A BURRAWANG garden has been listed among the world’s most beautiful by well-known horticulturalist and author Holly Kerr Forsyth.
Bruce Rosenberg’s garden at “Yarrawa” features with celebrating gardens from around the world such as Sissinghurst Castle (UK) and Monticello, the home of the third United States president, Thomas Jefferson, in Dr Kerr Forsyth’s book, Gardens of Eden: The World’s Most Beautiful Gardens.
At the launch of the Australian Open Garden Scheme 2009/10 season for the Sydney region yesterday, Dr Kerr Forsyth praised the “Yarrawa” garden for capturing a “spirit of place”.
“The gardens I love best all possess a clear sense of place and are true to the landscape, the history and the culture in which they are set,” she said.
When Mr Rosenberg began the garden 15 years ago, the land was denuded of its native rainforest, known as “Yarrawa Brush”, she said.
Mr Rosenberg has since reinstated rainforest species at the entrance to the 1.8 hectare (4.5 acre) “Yarrawa” garden, including lilly pilly, sally wattle, coachwood and sassafras.
Swathes of hellebores and spring flowering bulbs, maple, birch, dogwood and magnolia trees, a vegetable garden and even citrus trees have been nurtured by Burrawang’s “deep, chocolate rich soil” and 1500mm a year of rain, Dr Kerr Forsyth said.
Sculptures are dotted around the garden, including a rainforest spider-web created by a 14-year-old sculptor.
Australia’s Open Garden Scheme CEO, Neil Robertson, described Mr Rosenberg’s garden as “a tour de force”.
But Mr Rosenberg was modest about his achievement, telling guests that he was worried about the “rough edges and weeds” until he realised that the visitors would be fellow gardeners who would understand.
“No one would mistake Yarrawa for Sissinghurst,” he said.
Mr Rosenberg has opened his garden to the public as part of Australia’s Open Garden Scheme for many years.
The not-for-profit scheme promotes knowledge of and pleasure in gardens and gardening by opening Australia’s most inspiring private gardens to the public.
Since the scheme began in 1997, more than 4 million adults have visited open gardens in all states of Australia and the scheme has raised $4.5 million for charities chosen by the garden owners.

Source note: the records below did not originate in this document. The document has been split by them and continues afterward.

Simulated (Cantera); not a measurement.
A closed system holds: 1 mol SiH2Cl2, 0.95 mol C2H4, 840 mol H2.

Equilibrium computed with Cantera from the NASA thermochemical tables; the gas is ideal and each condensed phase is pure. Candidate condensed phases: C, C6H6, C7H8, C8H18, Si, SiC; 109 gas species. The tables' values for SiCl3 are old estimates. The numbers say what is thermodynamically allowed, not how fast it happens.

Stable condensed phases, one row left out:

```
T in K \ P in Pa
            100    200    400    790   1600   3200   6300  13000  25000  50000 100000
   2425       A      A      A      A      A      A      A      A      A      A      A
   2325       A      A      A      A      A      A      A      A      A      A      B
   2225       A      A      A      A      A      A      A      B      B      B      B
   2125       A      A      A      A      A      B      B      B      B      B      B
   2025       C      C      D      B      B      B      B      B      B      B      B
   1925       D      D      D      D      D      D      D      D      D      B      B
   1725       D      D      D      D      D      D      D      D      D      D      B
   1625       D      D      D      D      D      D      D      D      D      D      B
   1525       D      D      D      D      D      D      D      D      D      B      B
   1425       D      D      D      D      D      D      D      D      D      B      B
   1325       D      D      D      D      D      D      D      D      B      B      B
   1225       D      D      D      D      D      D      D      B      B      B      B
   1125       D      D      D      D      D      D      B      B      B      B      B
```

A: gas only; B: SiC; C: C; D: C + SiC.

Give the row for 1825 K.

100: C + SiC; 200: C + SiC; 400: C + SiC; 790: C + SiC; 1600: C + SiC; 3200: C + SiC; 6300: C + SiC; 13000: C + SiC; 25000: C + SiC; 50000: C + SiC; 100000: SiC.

Mr Robertston said following floods in Northern NSW and Queensland and bushfires in Victoria, AOG had established a National Garden Renewal fund which will to help gardeners to maintain their gardens through tough times. AOG has also donated $80,000 to Victorian bushfire victims, with the help of a successful Mother’s Day open day at Dame Elisabeth Murdoch’s Cruden Farm.